The practice involves dropping all presumptions and received language patterns. Instead of deploying familiar phrases "off the rack," writers need to approach each moment with fresh eyes. This means being willing to sit with uncertainty and not rushing toward quick meanings or symbols. The goal is to develop sustained attention that can stay with an observation long enough to discover what's actually there, rather than what we think should be there.
2. Drop received language to find authentic expression
Effective writing demands abandoning the prefabricated language we use to navigate daily life. Common phrases and culturally accepted expressions serve practical purposes for basic communication, but they cannot capture the nuanced reality that good writing requires. Writers must learn to sift through layers of received wisdom and habituated speech patterns to reach something more authentic.
This process involves recognizing when you're using language simply because it's familiar or socially acceptable. The challenge is developing awareness of these automatic responses and choosing instead to work with language that emerges from direct observation. While we all build upon etymological foundations, writers must push beyond surface-level usage to discover fresh ways of describing experience.
3. Pursue extended metaphors through literal observation
Great writing often emerges from following a single image or metaphor to its logical conclusion through purely literal thinking. Harding demonstrates this with his grandfather's hallucinated ceiling cracks, which he developed by asking successive "what if" questions. Each step remained grounded in physical reality—cracks widening, ceiling collapsing, revealing wires and plumbing, then sky, then stars falling.
This technique requires staying with an image longer than feels comfortable and pushing it further than initial instinct suggests. The key is maintaining literal observation rather than jumping immediately to symbolic interpretation. By following the physical logic of the metaphor, writers often discover profound connections they couldn't have planned. The meaning emerges from the process rather than being imposed upon it.
4. Character emerges through description, not exposition
Rather than creating artificial boundaries between interior and exterior experience, effective writing treats them as coextensive. Description of the external world becomes a vehicle for revealing character, eliminating the need for clunky transitions between outside observations and internal thoughts. A character's way of noticing and describing their environment reveals their personality more powerfully than direct psychological exposition.
This approach requires thinking like a painter with words, building up layers of sensory detail that simultaneously establish setting and character. The Boston Common becomes layered colors and light, which in turn reflects how a particular character processes their world. Description serves character development rather than existing as mere decoration.
5. Write for brilliant readers who want their minds challenged
Writers should aim to create work that cannot be fully grasped in a single reading, offering the richness that draws readers back repeatedly. This means providing layers of meaning and interconnection that reward deep engagement rather than delivering everything immediately accessible. The goal is creating an aesthetic experience that grows more satisfying with familiarity, like favorite music or films.

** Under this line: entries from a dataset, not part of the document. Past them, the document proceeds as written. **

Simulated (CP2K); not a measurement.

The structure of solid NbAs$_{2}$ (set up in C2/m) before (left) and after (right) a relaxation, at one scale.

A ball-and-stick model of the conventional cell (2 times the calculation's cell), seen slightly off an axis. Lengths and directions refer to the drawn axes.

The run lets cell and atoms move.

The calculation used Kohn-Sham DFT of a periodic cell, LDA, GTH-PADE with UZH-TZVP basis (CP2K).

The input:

This philosophy rejects the tendency to write down to readers or provide simple, digestible content. Instead, it treats readers as intelligent partners capable of doing interpretive work. Such writing becomes an act of generosity, offering readers the pleasure of discovery and the satisfaction of wrestling with complex beauty. The richness emerges from treating language as capable of infinite depth rather than mere information delivery.
6. Develop ambitious reverence for great literature
True literary ambition stems from reverence for masterworks rather than ego-driven desires for recognition. Writers should openly acknowledge their influences and aspire to create work worthy of standing alongside their literary heroes. This means studying Shakespeare, Melville, and other masters not to copy them but to understand how great art functions.
The distinction lies between wanting to write something as good as your favorite book versus wanting to be known as the person who wrote it. Genuine ambition focuses on the work itself and its contribution to literary tradition. This requires both humility about current limitations and confidence in the possibility of growth. Writers need permission to attempt greatness while remaining grounded in the craft itself.
7. Rhythm and tempo shape narrative time
Musical training directly translates to prose writing through the manipulation of time and pace. Just as drummers control tempo, writers control how readers experience narrative time through sentence rhythm and structure. Scenes can be written in half-time or double-time, speeding up or slowing down the reader's experience to match emotional content.
This involves hearing the beat and tempo of individual sentences before knowing their literal meaning. Writers can use monosyllabic words for punchy, rhythmic effects or polysyllabic words for flowing, tumbling passages. The key is matching sound patterns to content, creating a musical undertone that supports the narrative without becoming sing-songy or overly symmetrical.
8. Etymology reveals language's hidden depths
Daily dictionary reading opens up the mysterious evolution of words and their buried meanings. Understanding how words have changed over time allows writers to access deeper layers of meaning that exist beneath surface usage. For example, "temptation" originally meant a true test of character rather than seduction into wrongdoing.
This historical awareness adds dimensionality to prose without requiring obscure vocabulary. Writers can use familiar words with subtle awareness of their deeper resonances, slowing readers down just enough to let meaning saturate their attention. The goal isn't showing off etymological knowledge but enriching the texture of language through deeper understanding of how words actually work.
9. Protect the creative space from external voices
Serious writing requires periods of complete isolation from feedback, criticism, and outside expectations. The work itself becomes the primary authority on its own meaning, rather than agents, editors, or workshop participants. This doesn't mean avoiding all feedback forever, but rather establishing clear boundaries around the creative process.
Different writers need different approaches to feedback, and there's no universal right way to handle input. Some thrive on constant reader response while others need extended solitude. The crucial skill is developing self-awareness about what enables your best work and having the discipline to maintain those conditions. This includes learning to silence internal voices about what "real writers" should do and focusing instead on what actually gets good writing onto the page.
10. Reading ambitiously expands writing possibilities
Writing quality directly correlates with the caliber of books you read and how deeply you engage with them. Ambitious reading means tackling challenging works like Faulkner, Melville, and Shakespeare, then returning to them repeatedly as your understanding deepens. Each re-reading reveals new layers that were invisible during earlier encounters.
The goal is becoming intimate with great literature rather than simply consuming it once. This intimacy with masterworks provides a benchmark for your own writing and expands your sense of what's possible on the page. Your writing can only be as good as your best readings of the best books, making the quality of your literary diet directly relevant to your creative development.